At 7:02 pm, Shelby Walters was in the dugout with five no-hit innings under her belt, the game still scoreless. By 7:09 pm, Shelby Walters had recorded the first no-hitter in Blue Devil history.
No. 20 Duke erupted in the bottom of the fifth inning Thursday night to the tune of eight runs, with pinch-hitter Sydney Bolan walking off the 8-0 run rule win against N.C. Central with an opposite field home run. Naturally, the Blue Devils screamed out of the dugout to celebrate. But unlike for a typical walk-off home run, their focus quickly turned away from the batter who just cliched the victory, and toward a bewildered Walters.
“I wasn't really fully aware that it was happening, and then just literally 24 other girls are just like, ‘Oh my god, you just threw a no-hitter!’ and I'm like, ‘Oh whoa, whoa, okay sorry wait. I'm a little overwhelmed right now,’” Walters said. “I think, maybe the second inning, I was just like, 'Okay, things are going well,' and then after that, I don't really remember much. I'm always kidding with [head coach Marissa Young] that all my good games, I'm basically blacking out in the game, like I don't really know what's going on. So, maybe by the second inning I was like, 'Okay, things are rolling, things are good. [The umpire] has a good strike zone, defense looks good. You know, bats will pick up.' And by that point, I was like, 'Well, okay,' and then, you know, the rest is history.”
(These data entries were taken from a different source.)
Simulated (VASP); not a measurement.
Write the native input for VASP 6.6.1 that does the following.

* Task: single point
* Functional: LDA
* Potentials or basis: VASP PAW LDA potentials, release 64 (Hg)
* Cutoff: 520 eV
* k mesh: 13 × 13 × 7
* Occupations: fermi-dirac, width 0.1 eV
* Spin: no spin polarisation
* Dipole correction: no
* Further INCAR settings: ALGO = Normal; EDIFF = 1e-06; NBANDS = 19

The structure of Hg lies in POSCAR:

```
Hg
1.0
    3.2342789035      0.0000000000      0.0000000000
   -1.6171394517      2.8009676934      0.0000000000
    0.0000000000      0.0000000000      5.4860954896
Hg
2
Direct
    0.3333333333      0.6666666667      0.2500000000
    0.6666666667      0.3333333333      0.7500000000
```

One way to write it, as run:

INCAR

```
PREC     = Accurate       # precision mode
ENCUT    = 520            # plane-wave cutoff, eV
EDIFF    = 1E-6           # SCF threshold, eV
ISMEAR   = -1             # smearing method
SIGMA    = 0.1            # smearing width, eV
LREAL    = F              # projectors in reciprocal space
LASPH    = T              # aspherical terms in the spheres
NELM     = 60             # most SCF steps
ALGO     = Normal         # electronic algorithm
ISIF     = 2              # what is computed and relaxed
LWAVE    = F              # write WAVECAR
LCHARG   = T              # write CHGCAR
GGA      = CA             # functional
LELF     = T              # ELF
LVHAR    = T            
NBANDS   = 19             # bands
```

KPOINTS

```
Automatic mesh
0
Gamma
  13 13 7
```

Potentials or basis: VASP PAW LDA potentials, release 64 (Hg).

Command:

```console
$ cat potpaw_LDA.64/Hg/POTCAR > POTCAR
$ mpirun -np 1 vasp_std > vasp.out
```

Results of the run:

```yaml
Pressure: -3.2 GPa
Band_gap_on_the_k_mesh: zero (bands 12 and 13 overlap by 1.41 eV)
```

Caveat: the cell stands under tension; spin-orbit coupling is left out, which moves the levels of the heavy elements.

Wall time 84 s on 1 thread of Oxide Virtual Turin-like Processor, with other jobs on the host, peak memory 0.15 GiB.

“It really caught her by surprise, but couldn't be more proud of Shelby,” Young added. “She's worked so hard this year to be ready for moments like this, and I'm just glad to see her dominating in the way she has the beginning of the season.”
The accolade didn’t just come as a shock to Walters. It came as a shock to Young herself, and probably everyone else watching, too. Through the first four innings, Duke (14-1) was held to just two hits by N.C. Central (0-10) southpaw Kiara Hurley, coming closest to breaking the scoreless tie in a couple of runner-on-second-one-out instances and one bases-loaded-two-outs state. But nothing was chaining.
Not that it mattered to Walters. Each of her pitches were at their best throughout the night, and just a first-inning hit batsman was the lone mark standing between her and perfection. She’s never been a strikeout artist, whiffing just three Eagles, but strikes are certainly overrated when you can induce seven groundouts, a pop out and a foul out.
Softball is a game of excruciatingly slow development and precipitately instantaneous actions. For four innings, the two-seamer, the changeup, the curveball could be improving, until suddenly a couple fastballs don’t run enough and stay in the down-and-in power zone to a couple of righties.
Which is how Walters nearly allowed two hits to lead off the fifth, except centerfielder Jameson Kavel got excellent jumps on both balls to subjugate the abrupt panic of hard contact to the routine tedium of fly outs.
“Kavel’s literally just so fast in the outfield and she just tracks [fly balls] down,” Walters said. “I'm not really worried about the defense. I know that they've got my back, so I'm not afraid to throw one if I need to.”
That Walters spent so much of the night immersed in the humdrum of America’s Pastime could not have contrasted more with how she began the evening. Whereas Bryce Jarvis was loose in the warmups before his perfect game last year, Walters was as jittery as a june bug in a hen house.
“I was talking to [catcher Kelly Torres], actually, before the game…and I was like, ‘I'm like so hyper right now, like I don't know why,’" Walters said. “So we were like kind of meditating in the bullpen before, so I don't know if that had anything to do with [the no-hitter]. And I might just adopt it now into the bullpens, doing a little meditating before.”
A groundout followed that sequence of fly balls in the top of the fifth, and Duke came up in the bottom half of the inning praying for run support, any run support, to reward Walters’ immaculate performance. What followed was a drop-bunt single, a single to left, a single up the middle, consecutive successful suicide squeezes with runners safe at both home and first, a drag-bunt single, a bases-clearing double and, finally, Bolan’s walk-off.
“[Walters has] really been on fire since the start of the season,” Young said. “And honestly, no different than any other start. But I know she loves the big moments, and playing at home, on TV tonight, definitely lit a fire in her, and she was ready to shine.”
In a game associated with lazy Sunday afternoons and summers that stretch past the skyline, the time given within the game to appreciate the possibility of Walters’ accomplishment lasted all of seven minutes. The ACC Network announcers didn’t even realize she’d pitched a no-hitter until several minutes after Bolan crossed home plate.
“I didn't know it was the first [no hitter in Duke history]—first one?!” Walters said. “And then afterwards, Coach is like, ‘It's literally like the. First. One. Like, ever.’ And I was like, ‘Oh, shoot.' That's so exciting. I can't think of anything more honoring. I'm just honored to be remembered for something.”
The Blue Devils get a couple days off before hosting UConn Sunday.